Kura Forrester – Here If You Need
BATS Theatre, The Stage, 1 Kent Tce, Wellington
09/05/2023 - 13/05/2023
NZ International Comedy Festival 2023
Production Details
Here If You Need is the highly anticipated follow-up to Kura Forrester’s 2019 Billy T Award-winning show, Kura Shoulda Woulda.
Forrester (Taskmaster NZ, Educators) returns to stand up – updating us on where she’s at and how it’s all going. Her experience getting hearing aids, her time on Shortland Street, and finally getting a puppy.
Here If You Need is ‘guaranteed crack ups’ for all and is not to be missed!
Booking: https://www.comedyfestival.co.nz/find-a-show/i-wish-i-kura/
Price: $20 – $25
Time: 8.30PM
Comedian Kura Forrester
Comedy , Theatre , Stand-up comedy , Solo ,
60 minutes
Outrageous hilarity and a touch of poignance bring meaning to the cryptic title
Review by John Smythe 10th May 2023
The BATS Stage is marked out as a mini netball court. A small table holds a glass of red wine and a trophy cup. Another pedestal holds something that’s shrouded in secrecy. So before the show even starts, we are intrigued.
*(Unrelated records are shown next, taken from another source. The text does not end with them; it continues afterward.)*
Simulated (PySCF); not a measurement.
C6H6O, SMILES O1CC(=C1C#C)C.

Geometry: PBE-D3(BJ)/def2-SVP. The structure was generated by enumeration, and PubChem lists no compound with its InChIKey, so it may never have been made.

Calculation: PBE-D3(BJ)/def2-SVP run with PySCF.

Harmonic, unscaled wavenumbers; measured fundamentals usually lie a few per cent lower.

Leaping back on to the Standup Comedy court for the first time in four years, Kura Forrester exudes a friendly confidence that suggests she’s returned to her natural home – although those who have followed her acting career will know this is but one of the genres in which Kura excels. Of course she is best known for her two-and-a-half year stint on Shortland Street as Desdemona.
Introducing herself with a pepeha that links to her Māori and Pākehā origins via whenua, maunga and awa, Kura offers a surprising suggestion for what else we might include regarding places to which we feel most connected. The audience love it. Likewise her shout-outs to the Admins who have organised group bookings and the Wing-Ds in her life, bring the netball metaphor to the fore.
Most hilarious are her impersonations of people in a supermarket and a service station who recognise her as Desi, some treating her as the character herself and even believing it all happens live on air. Critiques and advice on social media are something else again – and Kura loves it. There’s nothing snide in her reactions to fans.
Her most searing impersonation is of herself as a teenager, and sharing her Goth poetry from those years bring laughter from us that is equal and opposite to her po-faced poet’s lack of humour.
With friends and relations becoming parents, Kura has been experiencing the Aunty vibe. Her story about having to offer advice to her niece at the mall segues from comedic fun to a deep dive into past traumas that have coloured to attitudes toward men who smile at her. Achingly funny.
The friend who took her son and his mate to Disney Land offers a salutary example of parenting that Kura may or may not follow if she gets to be one herself. Hey, she’s bought an apartment – “The whitest thing I’ve ever done!” – and the shrouded secret, which I won’t reveal here, proves she is in training for parenthood.
Her message to guys who wantonly waste their potential, and her physical representation of how she might counteract it, is as outrageously hilarious as it is poignant. That brings the substantive part of her 50 minute set to an end, apart from the presentation of the cup to a treasured Admin/Wing D. Initially ‘Here if you need’ seemed like a cryptic title. By the end of her show it is pregnant with meaning.